Question

In the figure, $\angle PQR = 100^\circ $, when P, Q and R are points on a circle with centre O. Find$\angle OPR$.

Answer 1

Hint:To solve this kind of problem use the let us use the theorem of the circle that the angle made by arc at the centre is double of the angle made by the same arc at any point on the remaining part of the circle.

 Complete step-by-step solution
Given,
In a given circle$\angle PQR = 100^\circ $, OP and OR are the radius of the circle.
Take point S, on the major arc of the circle and join with point P and R. Now PQRS is a cyclic quadrilateral inside the circle.

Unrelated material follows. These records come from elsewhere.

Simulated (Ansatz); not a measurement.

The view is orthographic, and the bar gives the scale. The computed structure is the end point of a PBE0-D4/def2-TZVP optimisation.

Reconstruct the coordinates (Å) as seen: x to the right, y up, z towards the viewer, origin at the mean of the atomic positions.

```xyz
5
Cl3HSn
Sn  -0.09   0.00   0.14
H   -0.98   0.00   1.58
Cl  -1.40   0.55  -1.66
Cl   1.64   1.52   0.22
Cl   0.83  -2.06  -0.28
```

The sum of the opposite angle of the quadrilateral is$180^\circ $.
$\angle PQR + \angle PSR = 180^\circ $
Substitute the value of $\angle PQR = 100^\circ $ in above equation.
$\begin{array}{c}
100^\circ + \angle PSR = 180^\circ \\
\angle PSR = 180^\circ - 100^\circ \\
 = 80^\circ
\end{array}$
Now, PQR arc is subtended $\angle POR$ at the centre of circle, $\angle PSR$ at point S.
Apply the theorem of circle and determine the angle subtended by arc PQR at the centre of circle which is double of the angle subtended on point S.
$\begin{array}{c}
\angle POR = 2\angle PSR\\
 = 2 \times 80^\circ \\
 = 160^\circ
\end{array}$
From $\Delta PQR,$ OP and OR are equal because these are radius of circle, so the angle$\angle OPR\,$ and $\angle ORP$ will also be equal.
The sum of all angles of $\Delta OPR,$
$\angle POR + \angle OPR + \angle ORP = 180^\circ $
Substitute the values in the above equation and we know $\angle OPR\, = \,\angle ORP$.
$\begin{array}{c}
160^\circ + \angle OPR + \angle OPR = 180^\circ \\
2\angle OPR\, = 180^\circ - 160^\circ \\
\angle OPR\, = \dfrac{{20^\circ }}{2}\\
\angle OPR = 10^\circ
\end{array}$
Therefore, the value of angle $\angle OPR = 10^\circ $.


Note: Use the concept of cyclic quadrilateral by taking point S on the periphery of the circle and making a cyclic quadrilateral PQRS inside a circle.To solve these type of problems have implement a small construction for the given figure to solve it easly.